FAA Plays Down Boeing 787 Security Concerns

However an FAA spokesperson played down the threat levels in an interview with Infosecurity. Alison Duquette said as far as the FAA is concerned, there was no security problem with the new 787 and the information published was part of the agency’s certification process to address all potential vulnerabilities.

“We are not aware of any problems with hacking into the network,” she said. “It’s all a standard part of the process and the issue has already been addressed.”

Duquette also said the FAA cannot publicly disclose the security protection features Boeing has integrated into the 787.

Worries rose about the 787’s security when in the Federal Register, the FAA stated the proposed architecture of the 787 was different from that of existing production and retrofitted airplanes.

“It allows new kinds of passenger connectivity to previously isolated data networks connected to systems that perform functions required for the safe operation of the airplane,” the document stated. “Because of this new passenger connectivity, the proposed data network design and integration may result in security vulnerabilities from intentional or unintentional corruption of data and systems critical to the safety and maintenance of the airplane.”
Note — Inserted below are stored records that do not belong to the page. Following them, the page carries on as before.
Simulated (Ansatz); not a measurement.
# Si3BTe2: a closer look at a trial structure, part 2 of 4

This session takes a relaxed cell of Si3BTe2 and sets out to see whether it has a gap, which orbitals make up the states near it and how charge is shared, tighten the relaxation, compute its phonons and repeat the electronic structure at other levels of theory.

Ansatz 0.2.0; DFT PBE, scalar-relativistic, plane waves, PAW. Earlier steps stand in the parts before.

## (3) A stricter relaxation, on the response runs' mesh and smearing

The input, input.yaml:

The FAA said that to “ensure the security, integrity and availability of flight critical systems, it will require Boeing to show that hackers and other unauthorized users cannot get access to them, before it will certify the craft as airworthy.”

According to the FAA document, the vulnerability exists because the 787’s computer systems connect the passenger network with the flight-safety, control and navigation network.

As part of its final conditions document, published January 2, the FAA requires that the 787 design “prevent all inadvertent or malicious changes to, and all adverse impacts upon, all systems, networks, hardware, software and data in the Aircraft Control Domain and in the Airline Information Domain and from all points within the Passenger Information and Entertainment Domain.”

Boeing has said it is aware of the FAA’s concerns and measures have been taken to make the 787 secure. A solution to the problem will be tested shortly.

Boeing spokeswoman Loretta Gunter explained the 787 has been designed to meet the security requirements outlined in the FAA’s special condition.

“Special conditions are the FAA’s way of documenting certification requirements that are not covered by existing rules,” she said. “They are coordinated with the manufacturer years ahead of time so there are no surprises in the requirements. We have already successfully completed our laboratory testing of our security for computing systems.”

More testing will take place when an actual plane is built. Boeing’s 787 is scheduled to enter service in November, 2008.